The first correlation of these substances was apparently by Lohneys, in 1617, who says
(Vom Bergwerk, p. 83-4) : " When the people in the smelting works are smelting, there is
" made under the furnace and in the cracks in the walls among the badly plastered stones, a
" metal which is called zinc or counterfeht, and when the wall is scraped it falls into a vessel
" placed to receive it. This metal greatly resembles tin, but it is harder and less malleable.
" . . . . The Alchemists have a great desire for this zinc or bismuth." That this metal
originated from blende or calamine was not recognised until long after, and Libavis
(Alchymia, Frankfort, 1606), in describing specimens which came from the East,
did not so identify it, this office being performed by Glauber, who says (De Prosperitate
Germanins,
Amsterdam, 1656) : " Zink is a volatile mineral or half-ripe metal when it is
" extracted from its ore. It is more brilliant than tin and not so fusible or malleable . . .

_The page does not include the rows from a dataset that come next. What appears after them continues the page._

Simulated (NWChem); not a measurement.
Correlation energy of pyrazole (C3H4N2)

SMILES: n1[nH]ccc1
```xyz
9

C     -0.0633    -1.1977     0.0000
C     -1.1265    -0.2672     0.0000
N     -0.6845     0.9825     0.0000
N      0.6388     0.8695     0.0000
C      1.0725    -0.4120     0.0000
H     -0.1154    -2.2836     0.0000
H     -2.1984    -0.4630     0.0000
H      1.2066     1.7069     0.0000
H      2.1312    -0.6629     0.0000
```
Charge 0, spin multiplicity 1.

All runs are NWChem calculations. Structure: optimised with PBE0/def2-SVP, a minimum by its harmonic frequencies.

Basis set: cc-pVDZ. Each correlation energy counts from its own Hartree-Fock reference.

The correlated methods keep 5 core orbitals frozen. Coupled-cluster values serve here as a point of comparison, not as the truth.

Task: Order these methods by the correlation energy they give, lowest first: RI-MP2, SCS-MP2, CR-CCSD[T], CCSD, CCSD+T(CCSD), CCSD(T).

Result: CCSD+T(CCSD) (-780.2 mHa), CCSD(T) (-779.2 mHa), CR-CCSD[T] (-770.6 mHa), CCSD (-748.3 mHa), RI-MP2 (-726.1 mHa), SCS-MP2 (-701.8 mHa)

" it turns (copper) into brass, as does lapis calaminaris, for indeed this stone is nothing but
" infusible zinc, and this zinc might be called a fusible lapis calaminaris, inasmuch as both
" of them partake of the same nature. ... It sublimates itself up into the cracks of the
" furnace, whereupon the smelters frequently break it out." The systematic distillation
of zinc from calamine was not discovered in Europe until the 18th Century. Henkel is
generally accredited with the first statement to that effect. In a contribution published as
an Appendix to his other works, of which we have had access only to a French translation
(Pyritologie, Paris, 1760, p. 494), he concludes that zinc is a half-metal of which the best ore
is calamine, but believes it is always associated with lead, and mentions that an Englishman
lately arrived from Bristol had seen it being obtained from calamine in his own country. He
further mentions that it can be obtained by heating calamine and lead ore mixed with coal
in a thick earthen vessel. The Bristol works were apparently those of John Champion,
established about 1740. The art of distillation was probably learned in the East.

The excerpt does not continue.